I Mapreduced a Neo store by Kris Geusebroek.
From the post:
Lately I’ve been busy talking at conferences to tell people about our way to create large Neo4j databases. Large means some tens of millions of nodes and hundreds of millions of relationships and billions of properties.
Our use case consisted of exploring our data to find interesting patterns. The data we want to explore is about financial transactions between people, so the Neo4j graph model is a good fit for us. Because we don’t know upfront what we are looking for we need to create a Neo4j database with some parts of the data and explore that. When there is nothing interesting to find we go enhance our data to contain new information and possibly new connections and create a new Neo4j database with the extra information.
This means it’s not about a one time load of the current data and keep that up to date by adding some more nodes and edges. It’s really about building a new database from the ground up everytime we think of some new way to look at the data.
Deeply interesting work, particularly for its investigation of the internal file structure of Neo4j.
Curious about the
…building a new database from the ground up everytime we think of some new way to look at the data.

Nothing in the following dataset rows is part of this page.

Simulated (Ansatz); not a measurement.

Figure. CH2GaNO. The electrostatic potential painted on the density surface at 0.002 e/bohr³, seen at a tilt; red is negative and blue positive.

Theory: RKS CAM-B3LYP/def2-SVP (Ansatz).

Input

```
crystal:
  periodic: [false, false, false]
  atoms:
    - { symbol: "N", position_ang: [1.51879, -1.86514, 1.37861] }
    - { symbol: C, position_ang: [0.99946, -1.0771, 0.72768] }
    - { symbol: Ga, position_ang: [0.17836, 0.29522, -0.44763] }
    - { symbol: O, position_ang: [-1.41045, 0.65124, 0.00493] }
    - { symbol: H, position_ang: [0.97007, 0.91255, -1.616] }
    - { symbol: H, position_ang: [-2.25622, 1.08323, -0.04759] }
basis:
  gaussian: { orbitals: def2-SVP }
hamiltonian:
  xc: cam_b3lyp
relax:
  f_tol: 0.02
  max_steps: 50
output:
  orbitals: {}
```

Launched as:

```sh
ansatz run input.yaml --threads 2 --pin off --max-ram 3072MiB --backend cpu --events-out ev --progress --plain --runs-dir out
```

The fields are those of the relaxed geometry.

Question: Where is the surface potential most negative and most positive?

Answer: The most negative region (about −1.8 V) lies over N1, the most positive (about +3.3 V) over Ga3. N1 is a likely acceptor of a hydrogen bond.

To what extent are static database structures a legacy of a shortage of CPU cycles?
With limited CPU cycles, it was necessary to create a static structure, against which query languages could be developed and optimized (again because of a shortage of CPU cycles), and the persisted data structure avoided the overhead of rebuilding the data structure for each user.
It may be that cellphones and tablets need the convenience of static data structures or at least representations of static data structures.
But what of server farms populated by TBs of 3D memory?
Isn’t it time to start thinking beyond the limitations imposed by decades of CPU cycle shortages?